If you can 100% guarantee that:
- Letter-strings are 2 or 3 characters
- There are always one or more primes/commas
- There is never any empty space before, after or in-between the letters and the marks
(aside from line-break)
You can use:
/^([a-zA-Z]{2,3})('+|,+)$/gm
var arr = /^([a-zA-Z]{2,3})('+|,+)$/gm.exec("pok'''");
arr === ["pok'''", "pok", "'''"];
var arr = /^([a-zA-Z]{2,3})('+|,+)$/gm.exec("baf,,,");
arr === ["baf,,,", "baf", ",,,"];
Of course, save yourself some sanity, and save that RegEx as a var.

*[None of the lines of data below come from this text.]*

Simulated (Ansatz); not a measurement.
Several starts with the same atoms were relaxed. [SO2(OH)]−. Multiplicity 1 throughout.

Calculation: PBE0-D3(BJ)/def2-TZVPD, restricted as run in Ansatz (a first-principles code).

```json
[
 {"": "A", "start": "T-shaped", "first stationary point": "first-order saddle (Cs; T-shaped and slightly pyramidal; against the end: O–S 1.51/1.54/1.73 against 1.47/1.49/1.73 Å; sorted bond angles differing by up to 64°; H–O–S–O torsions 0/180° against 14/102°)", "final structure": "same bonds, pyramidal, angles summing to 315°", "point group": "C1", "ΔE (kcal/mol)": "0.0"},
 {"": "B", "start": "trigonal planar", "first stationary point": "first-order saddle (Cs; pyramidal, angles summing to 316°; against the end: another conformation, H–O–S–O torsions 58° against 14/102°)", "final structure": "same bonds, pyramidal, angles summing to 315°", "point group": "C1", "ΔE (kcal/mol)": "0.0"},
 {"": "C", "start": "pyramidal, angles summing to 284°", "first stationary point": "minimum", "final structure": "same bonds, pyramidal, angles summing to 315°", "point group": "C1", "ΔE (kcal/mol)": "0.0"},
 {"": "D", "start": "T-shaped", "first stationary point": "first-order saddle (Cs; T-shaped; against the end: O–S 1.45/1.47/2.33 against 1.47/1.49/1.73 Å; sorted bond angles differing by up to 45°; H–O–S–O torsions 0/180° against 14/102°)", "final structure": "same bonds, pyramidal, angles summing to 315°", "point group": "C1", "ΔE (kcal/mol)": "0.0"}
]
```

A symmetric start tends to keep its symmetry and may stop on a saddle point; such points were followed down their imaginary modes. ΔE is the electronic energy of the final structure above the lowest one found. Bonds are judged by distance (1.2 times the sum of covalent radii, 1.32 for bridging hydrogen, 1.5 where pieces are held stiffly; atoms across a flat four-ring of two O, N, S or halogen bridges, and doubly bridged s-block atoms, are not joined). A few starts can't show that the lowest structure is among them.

And as a warning, if you haven't dealt with RegEx like this:
If a match isn't found -- if you try to match foo',''
by mixing marks, or you have 0-1 or 4+ letters, or 0 marks... ...then instead of getting an array back, you'll get null
.
So you can do this:
var reg = /^([a-zA-Z]{2,3})('+|,+)$/gm,
string = "foobar'',,''",
result_array = reg.exec(string) || [string];
In this case, the result of the exec is null; by putting the || (or) there, we can return an array that has the original string in it, as index-0.
Why?
Because the result of a successful exec will have 3 slots; [*string*, *letters*, *marks*]
.
You might be tempted to just read the letters like result_array[1]
.
But if the match failed and result_array === null
, then JavaScript will scream at you for trying null[1]
.
So returning the array at the end of a failed exec will allow you to get result_array[1] === undefined
(ie: there was no match to the pattern, so there are no letters in index-1), rather than a JS error.